DEV Community

Cover image for What Python Lists Really Are
Bhavesh Kukreja
Bhavesh Kukreja

Posted on • Originally published at Medium

What Python Lists Really Are

1. How Do Lists Really Work?

myList = [1, 2, 3, 4]

for i in myList:
    print(i)
Enter fullscreen mode Exit fullscreen mode

Pretty simple and intuitive right? All of us who have learned python have used lists at some point. Almost all tutorials, videos, boot camps and blogs talk about how to use them and what cool methods they provide. But have you ever wondered how do lists really work? How do they resize themselves automatically unlike the static arrays in C? What is Python hiding from us? How does it actually add or remove elements?

That's exactly what this article is about. We're going to answer all those questions by looking at the one place that holds the ground truth, the source code. Our mission is to go behind the curtain, peek at the C code that powers Python, and understand what a list really is. No magic, just plain logic.

So, why are we suddenly talking about C? When you type python3 in your terminal, you're running a program. That program, the most popular implementation of the Python language, is called CPython, and it's written almost entirely in C.

Think of it as the software that actually runs your Python script. Every time you create a list or call .append(), you're telling CPython to run a specific C function under the hood. To truly understand how lists work, we have to look at the C code that defines the list.

2. How does Python have Objects?

The first surprising fact is that Python, a famously object-oriented language, is built on top of C, a language that doesn't have classes or objects in the way we think of them. How does this even make any sense!?

The fundamental building blocks of object-oriented programming are really just structs (to group data), pointers (to create references), function pointers (to represent methods), and indirection (a way to decide which function to run at runtime).

These four building blocks let CPython support the key features of object-oriented programming: keeping data and methods together (Encapsulation), letting one class borrow from another (Inheritance), and letting objects behave differently depending on their type (Polymorphism).

Now we'll take a look at how those Objects are implemented using C!

Note: For simplicity's sake we will abstract some of the code, you can still check them out by clicking the hyper links! Since the main branch constantly keeps changing, we stick to 3.11 version.
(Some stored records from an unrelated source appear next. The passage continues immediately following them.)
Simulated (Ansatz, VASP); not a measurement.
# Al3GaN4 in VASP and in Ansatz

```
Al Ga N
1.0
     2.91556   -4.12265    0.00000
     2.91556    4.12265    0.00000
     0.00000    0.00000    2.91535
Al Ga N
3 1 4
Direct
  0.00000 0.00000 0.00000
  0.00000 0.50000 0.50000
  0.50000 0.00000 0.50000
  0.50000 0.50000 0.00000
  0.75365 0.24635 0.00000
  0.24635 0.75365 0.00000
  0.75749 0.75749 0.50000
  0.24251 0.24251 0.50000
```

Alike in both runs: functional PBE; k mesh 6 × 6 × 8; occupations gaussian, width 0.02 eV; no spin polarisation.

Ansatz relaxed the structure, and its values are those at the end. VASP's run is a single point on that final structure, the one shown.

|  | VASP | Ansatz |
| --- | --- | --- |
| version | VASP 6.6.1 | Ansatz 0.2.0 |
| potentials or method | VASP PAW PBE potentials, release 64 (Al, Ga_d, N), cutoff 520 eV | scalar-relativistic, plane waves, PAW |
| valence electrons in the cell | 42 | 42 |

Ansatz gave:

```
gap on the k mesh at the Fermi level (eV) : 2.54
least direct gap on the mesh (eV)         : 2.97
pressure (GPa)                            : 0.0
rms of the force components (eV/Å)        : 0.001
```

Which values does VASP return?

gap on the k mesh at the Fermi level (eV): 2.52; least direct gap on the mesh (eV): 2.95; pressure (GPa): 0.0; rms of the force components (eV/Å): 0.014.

2.1: The Universal Object - PyObject

This is the root of all Python objects. Every other object struct contains a PyObject within it, making it the absolute base of everything. Below is the definition of PyObject using structs and pointers.

typedef struct _object {
    Py_ssize_t ob_refcnt;
    PyTypeObject *ob_type;
} PyObject;
Enter fullscreen mode Exit fullscreen mode

Attribute Breakdown

1. ob_refcnt
  • Full Name: Object Reference Count.

  • What it is: A simple integer counter.

  • What it does: It keeps a running score of how many variables or other objects are currently referencing this one.

  • Why it matters: This is the main part of Python's main memory management system. When this count hits zero, Python knows nobody cares about this object anymore and frees its memory.

2. ob_type
  • Full Name: Object Type.

  • What it is: A pointer to another big, important struct called PyTypeObject.

  • What it does: This is the object's ID card. It tells CPython, "Hey, I'm an integer," or "Yo, I'm a list." This PyTypeObject is like a giant lookup table that holds all the "methods" for that type.

  • Why it matters: This is the magic that makes polymorphism work. When you call len(my_list), CPython looks at my_list's ob_type to find the correct C function to run for calculating the length of a list. This helps len() to run not just for lists but tuples, dictionaries and others too.

2.2: The Variable-Sized Foundation - PyVarObject

Some objects, like the number 7, have a fixed size. Others, like lists and strings, are containers that can hold a variable number of things. PyVarObject is the common foundation for all these variable-sized containers.

typedef struct {
    PyObject_HEAD
    Py_ssize_t ob_size;
} PyVarObject;
Enter fullscreen mode Exit fullscreen mode

That PyObject_HEAD is just a macro, which is a fancy C way of copy-pasting the two fields from PyObject right at the top of this struct. This is basically Inheritance! PyVarObject "inherits" ob_refcnt and ob_type, it then adds one new field which is ob_size.

Attribute Breakdown

ob_size
  • Full Name: Object Size.

  • What it is: Another integer counter.

  • What it does: It stores how many items are currently inside the container.

  • Why it matters: This is literally the number that len() returns. It's a pre-calculated value, which is why calling len() on a list or tuple is instantaneous, O(1), no matter how big it is. No counting required!

2.3: The List Object - PyListObject

Okay, brace yourself for the big secret, the one that got me into this whole mess. Internally, a dynamic, flexible Python list is basically just a static C array💀. Yeah, I had the same Pikachu face you're having right now.

typedef struct {
    PyObject_VAR_HEAD
    PyObject **ob_item;
    Py_ssize_t allocated;
} PyListObject;
Enter fullscreen mode Exit fullscreen mode

The PyObject_VAR_HEAD macro copy-pastes the fields from PyVarObject (ob_refcnt, ob_type, and ob_size). PyListObject then adds two list-specific fields.

Attribute Breakdown

1. ob_item
  • Full Name: Object Items.

  • What it is: The star of the show. It's a PyObject **, which means it's a pointer to a pointer to a Python object. You can think of it as an "Array of pointers". And since the pointers are of type PyObject, they can point to any possible Python object.

ob_item pointing to an array of pointers

  • What it does: It holds the memory address of a separate, contiguous C array. That array, in turn, holds the memory addresses of all the actual Python objects that are inside the list. It doesn't hold your ints and strs directly, it holds their addresses.

  • Why it matters: This is the "static C array". Because it's a contiguous block of memory, getting my_list[500] is a simple calculation, which is why item access is a super-fast O(1) operation.

2. allocated
  • Full Name: Allocated Slots.

  • What it is: An integer counter and the trusty sidekick to ob_size.

  • What it does: It tracks the total number of slots that the ob_item C array has reserved in memory.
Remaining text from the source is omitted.